From Egypt to Ann Arbor: The Building of the Papyrus Collection

At this point it may be worthwhile to explain just what is meant by the term papyrus, which is the source of our word paper. It has three common meanings. First, it is applied to the reed, Cyperus papyrus, native to the swamps of Egypt and the Sudan; secondly, to the paper made from the pith of this reed; and thirdly, to any bit of writing found on a piece of papyrus paper. Thus, a papyrus may be a single sheet or a fragment of one, a roll of sheets glued together, a book of leaves of papyrus paper, or the written content of any one of the above.

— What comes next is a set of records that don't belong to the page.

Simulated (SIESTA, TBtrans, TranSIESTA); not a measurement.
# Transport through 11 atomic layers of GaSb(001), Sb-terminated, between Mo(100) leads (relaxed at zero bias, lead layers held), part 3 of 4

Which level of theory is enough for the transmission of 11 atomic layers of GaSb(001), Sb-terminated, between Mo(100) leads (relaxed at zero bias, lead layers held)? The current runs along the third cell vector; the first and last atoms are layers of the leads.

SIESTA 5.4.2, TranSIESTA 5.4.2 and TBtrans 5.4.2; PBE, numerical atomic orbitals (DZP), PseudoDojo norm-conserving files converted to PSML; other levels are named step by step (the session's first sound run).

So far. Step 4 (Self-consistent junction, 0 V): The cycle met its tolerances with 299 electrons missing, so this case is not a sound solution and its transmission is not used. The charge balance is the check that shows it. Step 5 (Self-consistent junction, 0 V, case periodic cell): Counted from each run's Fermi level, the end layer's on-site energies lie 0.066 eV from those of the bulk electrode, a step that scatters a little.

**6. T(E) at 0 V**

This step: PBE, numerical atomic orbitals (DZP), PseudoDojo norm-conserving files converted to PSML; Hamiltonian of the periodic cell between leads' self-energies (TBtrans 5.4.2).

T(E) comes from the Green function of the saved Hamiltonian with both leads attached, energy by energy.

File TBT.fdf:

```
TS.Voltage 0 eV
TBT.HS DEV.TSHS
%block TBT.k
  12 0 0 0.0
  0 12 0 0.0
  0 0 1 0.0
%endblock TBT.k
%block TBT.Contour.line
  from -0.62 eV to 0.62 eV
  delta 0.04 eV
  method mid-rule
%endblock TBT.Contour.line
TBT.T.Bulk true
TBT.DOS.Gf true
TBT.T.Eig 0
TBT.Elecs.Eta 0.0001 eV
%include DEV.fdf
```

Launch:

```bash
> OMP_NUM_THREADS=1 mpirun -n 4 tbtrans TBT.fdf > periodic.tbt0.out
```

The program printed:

Paper was made from the papyrus plant as follows. Narrow strips were first cut from the pith of a reed of appropriate size. Three methods for cutting the papyrus pith have been postulated: the Ragab method, by which the pith is cut from one side only, the Corrado Bastile method, where cuts from all three sides are made, and finally the Hendricks method of unpeeling. Thus:

Then, while still fresh, a number of these strips of like length and width were laid parallel to each other, with slight overlaps, on a wet table to form a mat of the desired size. A second similar mat was laid above the first with the upper strips at right angles to the lower. The two layers were then bonded to each other and formed a single sheet.

After being dried and smoothed, the sheet was ready for use, and one could write on either or both sides of it. Prepared in this way and given proper protection from dampness and other destructive forces, papyri have lasted in excellent condition for hundreds of years, and in not a few cases for well over three thousand years. In Greek and Roman times the ink used for writing on papyrus was made from lamp-black, gum arabic and water; if red ink was desired, iron filings were added to its ingredients. Pens were hollow reeds. shaped and split like our quill pens.

From the third century B.C. papyrus became the chief writing material in the world of the Greeks and Romans. Its use declined in Europe after the Arab conquest of Egypt in A.D. 641, but persisted in the Near East for a long time. It was between the middle of the tenth and the middle of the eleventh century that its manufacture ceased for good, owing to over-exploitation of the papyrus beds and, more important, the competition of the cheaper rag paper introduced by the Arabs from the Far East. The ostraca, to which reference has been made above, are broken pieces of pottery used as a cheap form of writing material in the eastern Mediterranean area. For the most part, they comprise receipts and other short business documents, private letters, and memoranda of various sorts.

Although the use of papyrus for writing purposes was so widespread, it is only in Egypt that papyri have survived in great numbers. The dry climate and dry soil in Egypt above the Delta and outside the irrigated area have combined to protect from rotting not only the papyri carefully buried in tombs but also those which were abandoned in deserted towns and villages, whether in the buildings themselves or, as was more usual in courtyards and refuse heaps.